I just asked another question (see here: How to calculate the shape of a curve given y coordinates and slope?) and was advised by the user who answered my question to ask a new question. I would appreciate any help on this topic. As in the previous thread, I apologise in advance if I'm not using the proper terminology, but I'm learning.
Although my problem is stated in the linked thread, I'll re-state it here with the details that required me to open a new thread.
My Question:
I would like to figure out the shape of a curve given the information in the following graph:
On the y axis, I'm showing the slope of the curve whose shape I'm trying to find. On the x axis, I'm showing the y-coordinate of the curve corresponding to that slope. I am missing information about the x-coordinates of my curve. The different dots are different measurements I have made in an experiment.
First, I fit a non-parametric curve to my data (in this case, a loess regression curve):
This gives me a non-parametric description of the relationship between dy/dx of the curve whose shape I'm trying to find out, and its y coordinates.
In this case, I can intuitively understand that my mystery curve will have a sigmoidal shape because at low and high values of y, the slope is small, and at intermediate values of y, the slope is high.
I just learnt, in the previous question, that my problem involves solving a differential equation. However, there are times when I don't have an equation describing the relationship between dx/dy and y (as in the previous question that I asked), but instead I have a non-parametric curve like a loess (local regression) curve or a spline.
How could I solve this problem?
Many thanks in advance!





UPDATED ANSWER. I didn't delete my first answer (even not corresponding to the question) because this first answer gives a useful example to understand the general approach to solve a differential equation when some functions are not explicit but given on the form of data.
FIRST MEHOD :
Fit a polynomial equation with the data. The curve looks like a parabola. $$y'=\frac{dy}{dx}\simeq ay^2+by+c \tag 1$$ Usual linear regression leads to $\begin{cases} a\simeq -0.096 \\ b\simeq 1.91 \\ c\simeq 1.26 \end{cases}$
Note that the data is not accurate because it comes from a numerical scan of the graph given by Ender instead of a numerical table.
Of course a better fit should be obtained with a polynomial equation of higher degree. But this is of no interest with such a data of bad accuracy.

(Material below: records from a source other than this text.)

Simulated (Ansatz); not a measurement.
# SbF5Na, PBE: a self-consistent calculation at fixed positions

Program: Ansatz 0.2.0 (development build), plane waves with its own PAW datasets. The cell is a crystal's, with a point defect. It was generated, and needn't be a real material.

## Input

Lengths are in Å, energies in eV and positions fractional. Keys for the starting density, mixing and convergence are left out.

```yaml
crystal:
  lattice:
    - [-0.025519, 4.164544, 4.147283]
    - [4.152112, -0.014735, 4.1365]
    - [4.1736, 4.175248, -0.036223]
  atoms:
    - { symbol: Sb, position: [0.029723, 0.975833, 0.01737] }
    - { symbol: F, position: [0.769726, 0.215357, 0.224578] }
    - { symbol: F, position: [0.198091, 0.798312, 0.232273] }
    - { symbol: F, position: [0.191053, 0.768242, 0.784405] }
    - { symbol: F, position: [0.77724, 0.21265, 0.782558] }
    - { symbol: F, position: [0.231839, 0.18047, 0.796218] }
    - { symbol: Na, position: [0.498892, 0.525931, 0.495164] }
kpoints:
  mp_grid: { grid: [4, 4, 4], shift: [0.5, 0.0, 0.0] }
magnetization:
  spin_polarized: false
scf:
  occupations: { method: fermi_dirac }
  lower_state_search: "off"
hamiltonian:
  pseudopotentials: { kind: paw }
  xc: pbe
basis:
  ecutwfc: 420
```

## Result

Integrating Eq.$(1)$ leads to the approximate solution of the differential equation : $$x(y)=\int\frac{dy}{y^2+by+c}+\text{constant} \tag 2$$ No boundary condition is specified in the question. As a consequence the integration constant cannot be determined.
However we need a fully determined function in order to proceed to further numerical calculus. Supposing that the condition is $x(y_1)=0$ the above solution would be : $$x(y)=\int_{y_1}^y\frac{d\zeta}{\zeta^2+b\zeta+c} \tag 3$$ Of course, if another boundary condition is specified, one have change it in the numerical calculus.
The result of the first method is represented in the next figure :
There is no need for the analytic expression of the integral $(3)$. Numerical integration is sufficient with the usual incremental method : $$x(y+\delta y)=x(y)+\frac{1}{ay^2+by+c}\delta y$$ The computation and drawing were carried out with $\delta y=0.01$ for example.
Nevertheless one can use the analytical solution : $$x(y)= \frac{2}{\sqrt{4ac-b^2}}\left(\tan^{-1}\left(\frac{2ay+b}{\sqrt{4ac-b^2}} \right) -\tan^{-1}\left(\frac{2ay_1+b}{\sqrt{4ac-b^2}} \right)\right)$$ Or the inverse function : $$y(x)=-\frac{b}{2a}\pm\frac{\sqrt{4ac-b^2}}{2a}\tan\left(\frac12\sqrt{4ac-b^2}\: x+\tan^{-1}\left( \frac{2ay_1+b}{\sqrt{4ac-b^2}}\right) \right)$$ This is a complicated formula. That is why, in practice, it is easier tu proceed with numerical integration as pointed out above. $$ $$
SECOND METHOD :
Numerical integration of the data $(y_1,y'_1),\:...\:, (y_k,y'_k),\:...\:, (y_{20},y'_{20})$
With the same assumption $x(y_1)=0$ than in the first method, again one would have to add a convenient constant if the boundary condition was different.
$$x_1=0\quad;\quad x_k=x_{k-1}+\frac12\left(\frac{1}{y'_{k-1}}+\frac{1}{y'_k}\right)(y_k-y_{k-1})\qquad [\:2\leq k\leq 20\:]$$
On the next figure the result of the second method (in blue) is compared to the result of the first method (in red).
The discrepancy is probably due to the approximative method of integration in the second method. They are not enough points which are not regularly distributed. Some of the gaps between two consecutive points are too large.
That is why the first method is recommended especially in case of small number of points.
Moreover the first method provides the result on a continuous form while the second method provides the result on discret form. Often it is advantageous for further calculus to have a continuous function instead of a data table.